Residents of Al Nahda Dubai have long complained of poor infrastructure facilitities in the area. However, a major revamp of the community is expected to solve all these problems and upgrade the living experience in the populous neighbourhood.
Al Nahda was carved out of Al Qusais Industrial area, aimed to become a bustling residential community just a 10 minutes drive from the centre of Dubai. As it appreared, it quickly gained preference over bordering communities in Sharjah. According to the Dubai Statistics Center (DSC), Al Nadha 1 housed 11,250 residents in 2012, while Al Nahda 2 counted 18,234 residents.
However, as the area was filled with more residents the roads started to look smaller, parking facilities fewer, and travel time longer and longer. When rents started to rise, residents started to wonder if they should maybe not have moved to Al Nahda at all.

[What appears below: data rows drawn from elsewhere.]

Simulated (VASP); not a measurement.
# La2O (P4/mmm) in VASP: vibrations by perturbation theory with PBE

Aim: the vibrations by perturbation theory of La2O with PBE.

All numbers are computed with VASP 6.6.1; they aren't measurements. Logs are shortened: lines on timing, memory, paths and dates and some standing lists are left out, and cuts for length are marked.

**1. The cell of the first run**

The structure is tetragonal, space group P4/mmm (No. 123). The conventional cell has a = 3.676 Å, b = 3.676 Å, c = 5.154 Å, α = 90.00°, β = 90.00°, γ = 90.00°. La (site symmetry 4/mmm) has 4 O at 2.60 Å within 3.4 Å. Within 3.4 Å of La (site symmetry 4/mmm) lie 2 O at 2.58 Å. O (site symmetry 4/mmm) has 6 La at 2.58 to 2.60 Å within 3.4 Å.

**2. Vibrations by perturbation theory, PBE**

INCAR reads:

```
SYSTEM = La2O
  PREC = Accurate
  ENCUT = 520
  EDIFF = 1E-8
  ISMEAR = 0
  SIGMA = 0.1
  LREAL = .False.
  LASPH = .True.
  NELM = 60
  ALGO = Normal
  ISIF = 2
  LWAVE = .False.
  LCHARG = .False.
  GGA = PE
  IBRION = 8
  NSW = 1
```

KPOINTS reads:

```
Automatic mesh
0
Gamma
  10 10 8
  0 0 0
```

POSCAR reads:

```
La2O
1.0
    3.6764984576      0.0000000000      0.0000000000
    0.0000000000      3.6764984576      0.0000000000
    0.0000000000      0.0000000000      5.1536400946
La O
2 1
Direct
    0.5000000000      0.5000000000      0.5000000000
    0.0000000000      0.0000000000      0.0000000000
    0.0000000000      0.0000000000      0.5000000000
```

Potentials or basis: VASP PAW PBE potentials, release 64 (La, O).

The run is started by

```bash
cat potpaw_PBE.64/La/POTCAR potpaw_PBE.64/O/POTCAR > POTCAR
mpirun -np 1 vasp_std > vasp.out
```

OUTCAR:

This year, major improvements are expected to be carried out in Al Nahda 1, the least developed community of the two counterparts. More roads, better roads, and more parking are among the promises on the list for the community.
The Road and Transport Authority (RTA) has listed Al Nahda 1 as one of the communities where internal infrastructure requires upgrading. The project is set to commence in the last quarter of 2014. In a statement to Emirates 24|7, Maitha bin Adai, CEO of the Traffic and Roads Agency (TRA) said:
“The project consists of constructing around 20km length of road network and improving of the existing roads at Al Mamzar and Al Nahda 1. The proposed roads are either dual carriageway collectors, or local streets single carriageway.”
The road improvements should come as a blessing to residents, as current roads are often described as poorly maintained. Syed Mazhar, who has been living in the community since 2004 commented: “Residents and visitors to the area are faced with dirt roads that are poorly set up. The roads are under construction but not well maintained, which at times can be dangerous.”
Syed describes the community as a place which has seen great development over the years, but with little attention to the development of the road infrastructure. “Massive developments have made the city look glamorous, but in many parts we have to drive on bumpy roads which are creating a lot of inconvenience for motorists.”
Most important, however is the lack of street lights in the area, he adds. “The only lights that are visible are the headlights of the cars. This is very unsafe, especially for pedestrians who have a tough time walking on the edge of the road trying to hail a cab or public transport.”
According to Al Adai, street lighting, pavement signage and roadway signage will be see improvement too as they form part of the project. Furthermore, approximately 30 off-street parking areas are under design for the community, she added.